The Downtown sub-area is located in the heart of the city, between Lindenville and Sign Hill. The area includes a broad mix of land uses, but as of 2019, residential uses account for 70% of land area. Park space is extremely limited, with only two parks (the City Hall Tot Lot and the Cypress and Pine Park) accounting for less than a half-acre. Downtown contains the city’s two historic retail corridors, Grand Avenue and Linden Avenue. Each is defined by zero setback buildings with lively storefronts, but each is relatively short, lasting only a few blocks. The sub-area includes a large concentration of locally-designated historic landmarks, particularly along Grand Avenue, and the Grand Avenue Commercial Historic District, among other cultural and historic resources. Downtown houses just under one-fifth of the City’s entire population, and its residents are far more likely to be under 18, far less likely to be over 65, and more likely to identify as Hispanic/Latino compared to citywide averages.

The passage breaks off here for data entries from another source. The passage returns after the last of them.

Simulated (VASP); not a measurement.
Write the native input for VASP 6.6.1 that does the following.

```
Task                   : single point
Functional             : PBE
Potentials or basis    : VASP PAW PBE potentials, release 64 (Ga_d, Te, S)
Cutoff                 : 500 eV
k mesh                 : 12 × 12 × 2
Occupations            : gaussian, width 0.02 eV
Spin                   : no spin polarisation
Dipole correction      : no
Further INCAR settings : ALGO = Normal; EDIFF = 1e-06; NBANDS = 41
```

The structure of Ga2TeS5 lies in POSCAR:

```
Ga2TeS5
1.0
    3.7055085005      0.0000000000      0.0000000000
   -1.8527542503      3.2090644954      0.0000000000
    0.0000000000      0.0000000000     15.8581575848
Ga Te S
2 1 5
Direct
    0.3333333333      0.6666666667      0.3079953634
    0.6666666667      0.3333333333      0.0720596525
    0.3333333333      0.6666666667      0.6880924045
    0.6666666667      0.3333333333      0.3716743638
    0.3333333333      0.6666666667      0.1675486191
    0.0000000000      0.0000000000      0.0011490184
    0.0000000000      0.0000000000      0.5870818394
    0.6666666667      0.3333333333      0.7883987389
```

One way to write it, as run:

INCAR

The General Plan maintains Downtown as the heart of South San Francisco. It retains the core community land use vision articulated in the Downtown Station Area Specific Plan (DSASP) to create a vibrant and successful community center and a source of local pride. Like the DSASP, the General Plan retains historic activity-filled commercial corridors along Grand Avenue and Linden Avenue and compatible land use and density standards in surrounding residential neighborhoods. It promotes new residential, mixed use, and employment uses in order to support a sustainable and thriving Downtown. The General Plan retains most existing DSASP land use designations and policy in order to create predictable, incremental growth in Downtown. New policies also address the impacts of growth and gentrification on existing residents and businesses.
South San Francisco has a vivid arts and cultural identity and much of the city’s arts and cultural community is centered in Downtown. An important aim of this General Plan is to celebrate the history, culture, and diversity of Downtown and its residents and maintain Downtown as the heart of the community by retaining small, culturally diverse businesses and providing resources and programming to support arts, culture, and Downtown’s heritage.
Downtown is a home and gathering place for people of different income levels, races, and ethnicities. It is a center of art and culture, small and local business, housing, and transit that embrace the entire community. It celebrates the culture and history of the Downtown and of its residents. New growth is balanced with policies, actions, and investments to protect vulnerable residents, homes, and businesses from displacement, allowing them to sustain roots in the community. New community gathering spaces provide opportunities for existing and new residents to connect and interact.
The City supports existing neighborhood commerce and provides opportunities to expand commercial Downtown.
To ensure Downtown retains and attracts successful commercial businesses.
Policy SA-1.1: Reinforce Downtown dining and retail.
Reinforce Downtown as a dining and retail destination for all, maintaining the cultural diversity of businesses and allowing and encouraging outdoor dining in the public right of way.
Policy SA-1.2: Support small locally-owned businesses.
Continue to provide assistance to support small locally-owned businesses and develop a mechanism to support building upkeep and maintenance, signage, and façade improvements for Downtown businesses.
Policy SA-1.3: Support community-based organizations.
Support community-based organizations in Downtown South San Francisco and directly engage with these groups during planning and development processes.
Action SA-1.3.1: Create space for community-based organizations.
Study the potential to incentivize retention of commercial spaces affordable for community-based organizations through development requirements.